Next we’ll prove the Equivalence rule and the General Addition rule. These proofs are longer and more difficult than the ones we’ve done so far.
When \(A\) and \(B\) are logically equivalent, \(\p(A) = \p(B)\).
Proof. Suppose that \(A\) and \(B\) are logically equivalent. Then \(\neg A\) and \(B\) are mutually exclusive: if \(B\) is true then \(A\) must be true, hence \(\neg A\) false. So \(B\) and \(\neg A\) can’t both be true.
So we can apply the Additivity axiom to \(\neg A \vee B\): \[ \begin{aligned} \p(\neg A \vee B) &= \p(\neg A) + \p(B) & \mbox{ by Additivity}\\ &= 1 - \p(A) + \p(B) & \mbox{ by Negation.} \end{aligned} \]
Next notice that, because \(A\) and \(B\) are logically equivalent, we also know that \(\neg A \vee B\) is a logical truth. If \(B\) is false, then \(A\) must be false, so \(\neg A\) must be true. So either \(B\) is true, or \(\neg A\) is true. So \(\neg A \vee B\) is always true, no matter what.
So we can apply the Tautology axiom: \[ \begin{aligned} \p(\neg A \vee B) &= 1 & \mbox{ by Tautology.} \end{aligned} \] Combining the previous two equations we get: \[ \begin{aligned} 1 &= 1 - \p(A) + \p(B) & \mbox{ by algebra}\\ \p(A) &= \p(B) & \mbox{ by algebra}. \end{aligned} \]
Now we can use this theorem to derive the General Addition rule.
\(\p(A \vee B) = \p(A) + \p(B) - \p(A \wedge B)\).

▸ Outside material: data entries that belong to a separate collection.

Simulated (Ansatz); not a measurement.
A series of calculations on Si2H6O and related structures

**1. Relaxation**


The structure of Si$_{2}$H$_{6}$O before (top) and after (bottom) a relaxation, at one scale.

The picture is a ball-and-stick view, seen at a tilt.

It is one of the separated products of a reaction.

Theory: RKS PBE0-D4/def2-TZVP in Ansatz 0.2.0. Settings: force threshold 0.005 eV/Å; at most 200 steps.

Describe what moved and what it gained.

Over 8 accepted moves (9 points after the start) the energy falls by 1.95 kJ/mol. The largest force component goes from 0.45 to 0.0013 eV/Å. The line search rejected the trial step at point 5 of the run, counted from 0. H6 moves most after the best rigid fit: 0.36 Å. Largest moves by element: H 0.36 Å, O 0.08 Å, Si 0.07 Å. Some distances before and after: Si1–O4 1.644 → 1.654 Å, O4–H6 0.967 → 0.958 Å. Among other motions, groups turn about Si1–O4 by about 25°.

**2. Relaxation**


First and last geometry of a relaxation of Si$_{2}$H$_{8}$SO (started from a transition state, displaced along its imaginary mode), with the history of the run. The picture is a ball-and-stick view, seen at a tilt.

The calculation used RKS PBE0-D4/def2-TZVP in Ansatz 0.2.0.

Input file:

Proof. Start with the observation that \(A \vee B\) is logically equivalent to: \[ (A \wedge \neg B) \vee (A \wedge B) \vee (\neg A \wedge B). \] This is easiest to see with an Euler diagram, but you can also verify it with a truth table. (We won’t go through either of these exercises here.)
So we can apply the Equivalence rule to get: \[ \begin{aligned} \p(A \vee B) &= \p((A \wedge \neg B) \vee (A \wedge B) \vee (\neg A \wedge B)). \end{aligned} \] And thus, by Additivity: \[ \begin{aligned} \p(A \vee B) &= \p(A \wedge \neg B) + \p(A \wedge B) + \p(\neg A \wedge B). \end{aligned} \]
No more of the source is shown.